A little more of too little

Just something I didn’t get around to writing the other day, when thinking about S3 Standard Grades.   

What are the perceived benefits of bringing the exams forward? Please discuss.  I think it was explained to us at the time that there is a big drop in learning during second year, and that bringing the exams forward should keep the learning momentum going into exams.  Or something along those lines.  I seem to remember that, at the time, a fair proportion of parents thought that pushing the children towards earlier exams had to be a good thing.  I don’t know whether or not they still think that.  I was a doubter from the start but as this is now the system we find ourselves in, we have to make the best of it and the grapevine suggests that a lot more schools are going to be moving in that direction.

As I said – or tried to – in my earlier post, my main problem with it is the early reduction in the syllabus.  I do think that this is potentially of considerable benefit to the less able children who are are able to drop subjects they loathe and concentrate earlier on improving grades over a narrower syllabus.  But the more able children, who may well go on to higher education, can probably cope with a wider range of subjects for longer.  They are having to drop subjects they enjoy and would be happy doing for another year without the pressure of exams.  Once you’re onto that exam roller coaster, there is no let up until well after University.  The trouble is perhaps that a comprehensive system within the constraints of school organisation has to be designed to suit everyone at once. 
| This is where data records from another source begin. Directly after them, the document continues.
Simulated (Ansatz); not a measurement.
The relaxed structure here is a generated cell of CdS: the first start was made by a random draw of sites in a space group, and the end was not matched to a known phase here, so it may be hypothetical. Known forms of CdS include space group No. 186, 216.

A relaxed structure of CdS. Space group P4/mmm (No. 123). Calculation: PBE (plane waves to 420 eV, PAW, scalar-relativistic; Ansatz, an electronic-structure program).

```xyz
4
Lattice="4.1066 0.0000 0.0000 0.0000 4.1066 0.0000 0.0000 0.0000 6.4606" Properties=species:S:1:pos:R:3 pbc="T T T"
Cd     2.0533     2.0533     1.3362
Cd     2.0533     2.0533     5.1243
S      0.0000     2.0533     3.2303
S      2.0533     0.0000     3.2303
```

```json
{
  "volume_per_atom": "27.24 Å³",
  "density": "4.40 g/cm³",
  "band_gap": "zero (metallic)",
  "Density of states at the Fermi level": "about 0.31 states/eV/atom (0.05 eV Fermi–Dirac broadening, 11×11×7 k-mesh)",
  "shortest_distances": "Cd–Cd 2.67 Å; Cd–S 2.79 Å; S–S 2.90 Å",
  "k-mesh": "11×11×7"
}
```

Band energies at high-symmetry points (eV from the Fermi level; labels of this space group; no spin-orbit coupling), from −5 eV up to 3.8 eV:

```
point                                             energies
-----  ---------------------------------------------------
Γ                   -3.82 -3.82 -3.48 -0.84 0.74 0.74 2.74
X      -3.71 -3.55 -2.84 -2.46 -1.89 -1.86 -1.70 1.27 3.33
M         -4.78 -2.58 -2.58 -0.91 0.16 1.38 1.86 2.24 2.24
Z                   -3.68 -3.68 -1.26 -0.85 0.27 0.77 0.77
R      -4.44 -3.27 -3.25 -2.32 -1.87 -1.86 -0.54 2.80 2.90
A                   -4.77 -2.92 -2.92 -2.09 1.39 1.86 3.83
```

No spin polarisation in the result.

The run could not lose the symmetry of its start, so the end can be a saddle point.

2 thoughts on “A little more of too little

  1. I love your blog and have wanted to comment more than I have been able to (I always seem to be offline on the train when I read it). I think the reduction in scope might allow kids to get deeper into a subject in theory, but in practice examined courses tend to be more skimming than diving into a subject. Reading your previous post on Polonium made me think – great! – and then quickly made me think – “In reality, would teachers take a week ‘off’ bashing through content to do it? I think you are right. We must offer breadth as late on as possible. Otherwise we’ll end up with talented doctors, lawyers and mathematicians with no “culture générale”, as the French would say (if you stayed on doing French long enough to understand it, that is 😉

  2. Aw shucks, glad you’ve enjoyed reading it. No time, that’s the problem – no time to learn the things we don’t need, not enough to learn the things we might need and no way of figuring what we really do need. Out of curiousity I thought I might do something about what I learnt at school and what I do now. BUt that might have to wait until after Christmas as I now have 2 weeks 4 days to finish my current report and, sigh, I’m still fighting MapInfo.